The Treachery of the Labour Bureaucracy
This year’s May Day demonstration initiated by the Quebec union federations gave a taste of the broad discontent that continues to simmer in Quebec—and of the treacherous role of the union misleaders in channeling discontent into the arms of the PQ. Some 50,000 people from all over the province, mainly trade unionists, rallied on April 27 and marched to Montreal’s Place des Festivals, site of some of the huge student protests a year earlier.
The protest was called in opposition to “reforms” to Employment Insurance by the federal Tory government that further restrict access to EI, especially for seasonal workers in sectors like fishery, farming and tourism. But rather than mount a display of labour power against this attack, the Quebec union bureaucrats organized the May Day rally through a coalition that not only includes the unions, student federations and anti-poverty groups but also the Union des Municipalités du Québec (UMQ). The most prominent component of the UMQ is the Montreal city government, which is orchestrating the mass arrests of left-wing activists!
According to Lucie Martineau, president of the SFPQ public employees union, the protest showed “a huge consensus in Quebec against this reform. It’s not only the unions, but also the municipalities, workers in the agricultural sector, economic, cultural and community organizations who oppose it” (Le Devoir, 29 April). The president of the Centrale des Syndicats du Québec declared: “The diversity of our coalition will mark history. Twice, the four political parties in the National Assembly have voted unanimously against this reform. The federal government cannot ignore such a consensus.” A year ago, the Quebec union leaders joined angry protests against the Charest government; today they are pleased that these same Liberals, now in opposition, are part of an anti-Harper “consensus.”

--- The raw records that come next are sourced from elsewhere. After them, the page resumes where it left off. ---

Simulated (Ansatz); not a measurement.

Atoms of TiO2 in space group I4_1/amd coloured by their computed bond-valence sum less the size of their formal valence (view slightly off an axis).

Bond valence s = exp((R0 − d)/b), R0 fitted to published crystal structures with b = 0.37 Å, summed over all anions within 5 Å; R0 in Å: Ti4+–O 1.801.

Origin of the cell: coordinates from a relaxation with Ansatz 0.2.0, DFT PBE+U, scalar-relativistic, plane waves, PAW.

The Harper Tories are rightly hated by just about everyone in Quebec, making them an easy target. But the labour tops breathed not a word against the attacks being carried out by the PQ government. For its part, the PQ wasted no time in framing opposition to the federal reforms as a nationalist crusade, creating a “national commission” on EI and putting former Bloc Québécois leader Gilles Duceppe at its head. On May 1, the leaders of the Quebec union centrals held a polite meeting with Marois to, among other things, ask her to fight against federal policies like the EI cuts.
For Revolutionary Internationalist Leadership!
Throughout the student strike, we emphasized that the road to victory lay through mobilizing the social power of the working class. Thanks to its central position in the capitalist economy—in the factories, the mines, the transportation systems—the working class can shut down the flow of production and thus of capitalist profit. Quebec labour has a history of militant struggle, including mass defiance of strikebreaking injunctions in the 1972 general strike. But the fighting power of the unions has been sapped by decades of collaboration with the enemy class on the part of the nationalist labour bureaucracy.
The union misleaders worked to channel the student strike and the social crisis it generated onto the shoals of bourgeois parliamentarism. After trying to force a sellout “compromise” down the student federations’ throats, the labour tops pushed for elections as the road to “social peace.” By late summer, the mass protests became dominated by electoralism, as hatred for the Liberals was transformed into support for one or another nationalist party: the PQ, the more left-talking petty-bourgeois populist Québec Solidaire (QS) or the “hard” nationalists of Option Nationale. While not endorsing any party, the anarchist-influenced CLASSE—initiated by ASSÉ for the student strike—also pushed “lesser evil” politics, calling demonstrations around the demand, “Neoliberals out!”
The hold of nationalism in Quebec flows from and is constantly reinforced by the Anglo chauvinism that dominates the Canadian state. The unions in English Canada overwhelmingly support the right-wing social democrats of the NDP or even the bourgeois Liberals, parties with long records of hostility to Quebec’s national rights. The NDP recently underscored this by opposing a parliamentary motion by the Bloc that called to withdraw the infamous Clarity Act, enacted by the then federal Liberal government in 2000 to ban Quebec’s democratic right to national self-determination.
The result of all this is a working class that is deeply divided along national lines, greatly undermining the prospects for united struggle against the exploiters, whether they be English Canadian or Québécois. For this reason, we Marxists advocate independence for Quebec. We do so as proletarian internationalists: getting the national question off the agenda would create better conditions for the workers to understand that their “own” national capitalists are not allies but class enemies.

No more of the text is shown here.